Monday, May 25, 2009

Memorial Day

It’s hard not to think of my father on Memorial Day. He served in the 34th Division of the 133rd Infantry during WWII, inducted into the Army on December 3, 1942 and honorably discharged on November 9, 1945. He managed, unlike many of his army “buddies” and friends, to survive his time in active combat with only a shrapnel wound that got him a Purple Heart. But the internal scars of the time he spent in Africa and Italy never left him.

Like much of his generation he did not like to talk much about “The War”. He would wake himself up from his nightmares yelling, his words not clear but without a doubt frightened.  I wanted to ask, what was it like, what did you see that has not left you? But my mother, as if anticipating my questions, would just look at me and whisper, her finger over her lips, “It’s from The War.”

I learned more about that time after he died. My Aunt Jean gave my mother an old cardboard box, stuffed to  overflowing with all the letters my grandmother had saved that he had written home during that war. The letters were intended to make Nana feel better, to keep her protected from what he was witnessing and engaging in and to assure her and the rest of the family he was safe and would be home soon.

But behind the words he wrote, in between the ones that had been cut out with a sharp edge by the censors, in case they got into the hands of the enemy, I learned of the young, carefree, idealistic, twenty year old man my father had been when he was called to duty. In those letters I saw the boy grow up more quickly than he had intended or wanted to.

My father was never a supporter of the Vietnam War, but he was always a supporter of the troops. His time overseas taught him that war, anyway you looked at it, was not a good thing and something to avoid. But he supported, unwaveringly the people who put their lives on the line so we can enjoy the freedoms we do.

I believe he would feel the same way today. No matter what his feelings might be about the wars we engage in, he would support the troops and he would be concerned with what their lives would be like if and when they are lucky enough to return home. 

My father kept his internal wounds to himself. That was how his generation dealt with their horrors. 
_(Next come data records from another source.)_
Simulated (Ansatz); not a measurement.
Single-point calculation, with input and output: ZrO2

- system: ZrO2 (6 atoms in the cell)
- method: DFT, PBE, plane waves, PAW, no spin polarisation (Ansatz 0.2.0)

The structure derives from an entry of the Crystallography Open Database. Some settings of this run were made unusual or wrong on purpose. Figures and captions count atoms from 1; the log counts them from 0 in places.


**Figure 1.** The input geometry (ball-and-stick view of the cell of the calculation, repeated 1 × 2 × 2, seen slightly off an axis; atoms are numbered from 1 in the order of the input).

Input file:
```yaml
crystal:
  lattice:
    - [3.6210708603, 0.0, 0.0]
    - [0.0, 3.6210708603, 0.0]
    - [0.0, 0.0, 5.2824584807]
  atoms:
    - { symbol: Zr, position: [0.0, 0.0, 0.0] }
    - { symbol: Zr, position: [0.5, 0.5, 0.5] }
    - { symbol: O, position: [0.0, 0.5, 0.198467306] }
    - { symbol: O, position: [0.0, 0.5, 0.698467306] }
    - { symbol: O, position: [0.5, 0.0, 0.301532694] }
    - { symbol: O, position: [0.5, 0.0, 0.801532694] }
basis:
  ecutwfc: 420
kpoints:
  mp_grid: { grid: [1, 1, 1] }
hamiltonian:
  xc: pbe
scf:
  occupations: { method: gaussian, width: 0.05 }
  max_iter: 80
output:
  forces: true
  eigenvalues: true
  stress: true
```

But I know if James John Tombrakos knew there was a better way he would be supporting it. He would be behind organizations like whose support goes beyond the physical to the psychological wounds of war. Dad, always my hero, would be asking how we are giving thanks for those who gave their lives so we can live ours. And he would want to know what our government is doing to support the soldiers who do get to come home.  And if it's enough.

(this was originally entitled  Memorial Day 2009. It has been updated for Memorial Day 2013.)


Alexandrea said...

Thank you, for sharing that...

Anonymous said...

Your father was so handsome; you look like his daughter too.